Do you ever drive down the road and see a funny license plate or bumper sticker? Yesterday, I saw one on a car that made me laugh. Her license read 'L8TR YALL'. Don't know why, but I found it funny. A few weeks ago a bumper sticker about made me wreck. It read 'I wanna be like Barbie, That b**tch has everything'. Sorry, but I laughed hysterically. I guess everyone has seen the ones that say 'My son/daughter is and honor student as such and such school'. Well my hubby saw one on the back of a pickup that said 'My kid beat up your honor student today'. Not nice, but funny. My grandpa's Park Avenue says 'I am spending my child's inheritance'. LOL Seen any good ones?

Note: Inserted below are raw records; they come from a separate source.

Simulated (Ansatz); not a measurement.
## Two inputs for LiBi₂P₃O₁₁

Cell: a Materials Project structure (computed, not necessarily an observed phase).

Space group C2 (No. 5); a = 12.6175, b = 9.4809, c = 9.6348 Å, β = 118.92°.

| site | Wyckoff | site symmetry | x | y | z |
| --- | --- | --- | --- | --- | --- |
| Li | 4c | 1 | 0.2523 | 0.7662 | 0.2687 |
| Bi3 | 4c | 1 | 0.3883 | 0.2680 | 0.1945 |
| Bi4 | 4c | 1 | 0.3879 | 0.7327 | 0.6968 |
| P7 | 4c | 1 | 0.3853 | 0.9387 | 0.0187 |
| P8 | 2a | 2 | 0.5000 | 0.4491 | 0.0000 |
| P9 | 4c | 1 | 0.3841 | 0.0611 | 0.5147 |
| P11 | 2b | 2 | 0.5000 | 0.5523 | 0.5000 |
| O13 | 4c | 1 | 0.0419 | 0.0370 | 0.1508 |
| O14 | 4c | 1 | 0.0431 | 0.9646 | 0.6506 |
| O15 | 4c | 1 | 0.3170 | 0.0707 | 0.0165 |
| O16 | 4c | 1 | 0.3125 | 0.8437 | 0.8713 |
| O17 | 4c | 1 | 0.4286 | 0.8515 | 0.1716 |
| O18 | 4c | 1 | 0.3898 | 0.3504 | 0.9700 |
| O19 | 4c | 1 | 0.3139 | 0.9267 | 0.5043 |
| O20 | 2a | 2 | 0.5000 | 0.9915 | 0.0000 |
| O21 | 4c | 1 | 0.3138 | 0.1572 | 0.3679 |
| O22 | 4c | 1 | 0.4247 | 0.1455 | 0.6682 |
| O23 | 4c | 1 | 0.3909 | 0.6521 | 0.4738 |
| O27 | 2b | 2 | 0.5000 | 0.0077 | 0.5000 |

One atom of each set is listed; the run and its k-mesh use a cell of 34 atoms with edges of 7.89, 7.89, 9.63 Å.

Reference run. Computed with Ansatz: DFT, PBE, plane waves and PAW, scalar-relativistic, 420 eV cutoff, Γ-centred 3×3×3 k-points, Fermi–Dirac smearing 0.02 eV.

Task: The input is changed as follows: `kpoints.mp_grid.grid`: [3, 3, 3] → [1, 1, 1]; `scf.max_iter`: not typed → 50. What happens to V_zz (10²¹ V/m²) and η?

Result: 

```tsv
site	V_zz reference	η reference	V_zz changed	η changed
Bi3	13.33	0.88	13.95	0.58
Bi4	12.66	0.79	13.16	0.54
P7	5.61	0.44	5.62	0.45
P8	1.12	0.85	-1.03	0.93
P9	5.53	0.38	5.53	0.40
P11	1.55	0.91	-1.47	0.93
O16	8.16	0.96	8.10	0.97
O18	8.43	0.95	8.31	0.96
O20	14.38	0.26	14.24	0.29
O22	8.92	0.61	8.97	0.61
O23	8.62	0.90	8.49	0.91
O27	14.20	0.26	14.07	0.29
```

Funny license plates/bumper stickers.
Here's a few that made me laugh!
Hire teenagers while they still know everything!
Very funny Scotty, Now beam up my CLOTHES!
Fleece on earth, good wool to ewe!
One who farts in church sits in his own pew!
Not tonite Dear, I have a modum!
Compost Happens!
Badseed I love the Barbie one, never seen that one!
Thanks for the morning chuckles.
T-lily ;o)
Not sure I should admit to this, but that may have been my dad you saw...the one with the honor student thing. I know he has one on his car...lol. And no, it wasn't refering to me :) I'm a nice guy...I guess...lol
I've got one I like...
Mean People Suck. :)
Here's something I got a few weeks ago. WARNING: Some of the following is (very) politically incorrect!!
BUMPER STICKERS-that should exist!
1) I don't suffer from insanity; I enjoy every minute of it.
2) I Work Hard Because Millions On Welfare Depend on Me.
3) Some people are alive only because it's illegal to kill them.
4) I used to have a handle on life, but it broke.
5) Don't take life too seriously, you won't get out alive.
6) WANTED: Meaningful overnight relationship.
7) You're just jealous because the voices only talk to me.
8) BEER: It's not just for breakfast anymore.
9) I got a gun for my wife, best trade I ever made.
10) So you're a feminist...Isn't that cute.
11) Beauty is in the eye of the beer holder.
12) Earth is the insane asylum for the universe.
13) I'm not a complete idiot, some parts are missing.
14) Earth first...we'll mind the other planets later.
15) I'm just driving this way to [deleted] you off.
16) Out of my mind. Back in five minutes.
17) As long as there are tests, there will be prayer in public schools.
18) I want to die in my sleep like my grandfather...not screaming and yelling like the passengers in his car.
19) God must love stupid people, he made so many.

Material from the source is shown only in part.